Eduardo Ochs (Mar 10 2022 at 04:17):Most texts on Category Theory are written in a very terse style, in which people pretend a) that all concepts are visualizable, and b) that the readers can reconstruct the diagrams that the authors had in mind based on only the most essential cues. As an outsider I spent years believing that the techniques for drawing diagrams were part of the oral culture of the field, and that the insiders could read texts on CT reconstructing the "missing diagrams" in them line by line and paragraph by paragraph, and drawing for each page of text a page of diagrams with all the diagrams that the authors had omitted. My belief was wrong: there are lots of conventions for drawing diagrams scattered through the literature, but that unified diagrammatic language did not exist. In this chapter I will show an attempt to reconstruct that (imaginary) language for missing diagrams: we will see an extensible diagrammatic language, called DL, that follows the conventions of the diagrams in the literature of CT whenever possible and that seems to be adequate for drawing "missing diagrams" for Category Theory. Our examples include the "missing diagrams" for adjunctions, for the Yoneda Lemma, for Kan extensions, and for geometric morphisms, and how to formalize them in Agda.
Eduardo Ochs (Mar 10 2022 at 04:19):So, if anyone here feels that he/she/they know how to supply the "missing diagrams" for many categorical texts, please say "HI"...
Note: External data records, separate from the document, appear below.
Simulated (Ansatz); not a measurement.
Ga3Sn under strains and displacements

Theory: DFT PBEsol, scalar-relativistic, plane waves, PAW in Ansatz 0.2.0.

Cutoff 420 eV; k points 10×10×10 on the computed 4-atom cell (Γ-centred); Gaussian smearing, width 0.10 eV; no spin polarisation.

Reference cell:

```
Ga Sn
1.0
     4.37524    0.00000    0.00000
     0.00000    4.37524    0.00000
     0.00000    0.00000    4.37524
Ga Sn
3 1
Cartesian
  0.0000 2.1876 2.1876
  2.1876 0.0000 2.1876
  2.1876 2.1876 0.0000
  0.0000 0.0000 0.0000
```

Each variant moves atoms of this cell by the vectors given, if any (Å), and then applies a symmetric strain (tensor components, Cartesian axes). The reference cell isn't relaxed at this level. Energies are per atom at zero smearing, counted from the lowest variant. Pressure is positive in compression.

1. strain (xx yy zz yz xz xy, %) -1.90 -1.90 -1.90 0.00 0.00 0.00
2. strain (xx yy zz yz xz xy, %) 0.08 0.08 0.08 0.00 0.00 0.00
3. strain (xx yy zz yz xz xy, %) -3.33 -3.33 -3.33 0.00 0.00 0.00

Eduardo Ochs (Mar 10 2022 at 04:21):Here's one diagram from the paper:
sshot.png
Eduardo Ochs (Mar 10 2022 at 04:25):And here is a link to the paper itself:
http://angg.twu.net/LATEX/2022on-the-missing.pdf
Zhen Lin Low (Mar 10 2022 at 04:54):Eduardo Ochs said:
Most texts on Category Theory are written in a very terse style, in which people pretend a) that all concepts are visualizable, and b) that the readers can reconstruct the diagrams that the authors had in mind based on only the most essential cues.
I consider myself an insider but I don't myself employ such a visual mode of thinking, so I never even noticed that people (or a majority, or whatever) pretend that all concepts are visualisable. (That is not say I don't use diagrams. I do – but mainly to clarify what I mean when I have lots of anonymous arrows identified primarily by their formal domain and codomain.)
Mike Shulman (Mar 10 2022 at 05:41):If your claim is that a formalized "diagrammatic language" doesn't exist that encompasses all the sorts of diagrams that people draw, then that may be true. But I don't think that contradicts an assertion that people can read a text on category theory and translate it into diagrams.
Chad Nester (Mar 10 2022 at 06:03):You might like the book "Categories, Allegories". It open by presenting a formal language of diagrams.
Chad Nester (Mar 10 2022 at 06:05):Although it might not be exactly what you're after.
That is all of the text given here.